I see Cody the dog pretty often since he is my friend’s dog and lives across the street from me. Every time I am invited into their home Cody usually attacks my daughter and I out of excitement of seeing us, and I usually pat him on the head and tell him to calm down. To which my friend or her husband, with our interest in mind, will tell Cody to go to his Kennel, and if that didn’t calm him down then he’d be put outside. Yesterday was the first time that I came over her house just to hang out with Cody. No babies, since my friend’s son was at daycare, while I left my daughter with her grandmother.

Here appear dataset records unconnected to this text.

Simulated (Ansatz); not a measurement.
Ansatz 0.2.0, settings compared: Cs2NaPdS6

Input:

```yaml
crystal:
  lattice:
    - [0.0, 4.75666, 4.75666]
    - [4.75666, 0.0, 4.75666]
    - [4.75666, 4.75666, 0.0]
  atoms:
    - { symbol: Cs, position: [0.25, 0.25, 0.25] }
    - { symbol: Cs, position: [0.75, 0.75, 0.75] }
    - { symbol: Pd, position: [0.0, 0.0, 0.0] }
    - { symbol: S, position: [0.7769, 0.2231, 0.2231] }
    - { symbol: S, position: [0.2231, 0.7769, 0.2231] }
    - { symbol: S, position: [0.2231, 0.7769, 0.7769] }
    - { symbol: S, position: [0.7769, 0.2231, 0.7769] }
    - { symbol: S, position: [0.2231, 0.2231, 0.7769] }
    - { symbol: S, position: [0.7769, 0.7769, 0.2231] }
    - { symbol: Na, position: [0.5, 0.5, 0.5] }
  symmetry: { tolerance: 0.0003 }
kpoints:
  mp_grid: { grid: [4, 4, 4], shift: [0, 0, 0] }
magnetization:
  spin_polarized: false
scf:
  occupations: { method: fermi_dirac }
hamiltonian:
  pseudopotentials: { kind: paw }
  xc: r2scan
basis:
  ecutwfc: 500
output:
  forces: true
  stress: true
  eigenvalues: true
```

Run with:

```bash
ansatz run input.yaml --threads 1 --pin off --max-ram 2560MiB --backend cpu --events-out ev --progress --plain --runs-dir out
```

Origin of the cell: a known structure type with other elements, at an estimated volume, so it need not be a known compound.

Upon entering his home, he did what he normally does, he greeted me with nuzzles and licks, to which I greeted him back with hugs and air kisses. I then looked into his eyes and spoke to him telling him what beautiful eyes he had. I never noticed that one of his eyes pigmentation was only partially brown and the other half white. My friend told me that it was probably scratched in the womb. While she spoke about Cody, I just pictured how life would be in the womb of a dog. How it must have felt for his mother. What happened to her after her babies were born, and if she kept any of them? I then told my friend that I thought that animals had souls. How could animals not have souls, they feel joy, they know pain, and they love. She agreed with me and told me her thoughts on the subject. I then asked what he likes, to which she responded that he loves to be brushed. I soon had a brush in my hand and a biscuit in the other. Cody was very calm and seemed extremely happy.
Spending time with him began to remind me of my family dog Tami, who died a few years ago due to old age and kidney failure. She too loved this sort of attention. But then again who doesn’t? For instance, my daughter loves to be brushed and given treats too.
Tami though never seemed like a dog to me. I considered her my sister and my parents considered her their daughter. When she died we all became depressed to some extent. My father though, suffered the most. He broke down in tears to about everyone within an arms distance from him. He knocked on neighbors doors telling them of his loss. Many have said to him “why don’t you get another dog?” Yet he refuses, saying that he doesn’t want another. That’s how I would feel if my daughter died. I too would feel broken, at my wits end. She too would be irreplaceable.
Tami was my father’s closest friend and daughter. They spent every day in each other’s company. While my mother went to work, my father and Tami watched TV together, ate together, and sat outside in the sun together. When my mother returned home in the evening they went on a walk together. Even when she first began to loose her strength, they would pick her up when she became tired and hold her for parts of the walk that she couldn’t handle.
But back to Cody, the entire time I had been there he had received all our attention and thoughts. Every time our mouths opened Cody was the topic of discussion. From the story of his life, to the treatments of animals, and to what tricks and words he understands. Cody and I bonded that morning.
The funny thing is when I got home; my daughter seemed to have known where I was. She doesn’t speak but she can cry as she motioned towards the front door, reaching out. How could I say no to her? I returned to my friend’s house with Kimya so that she too could hang out with Cody.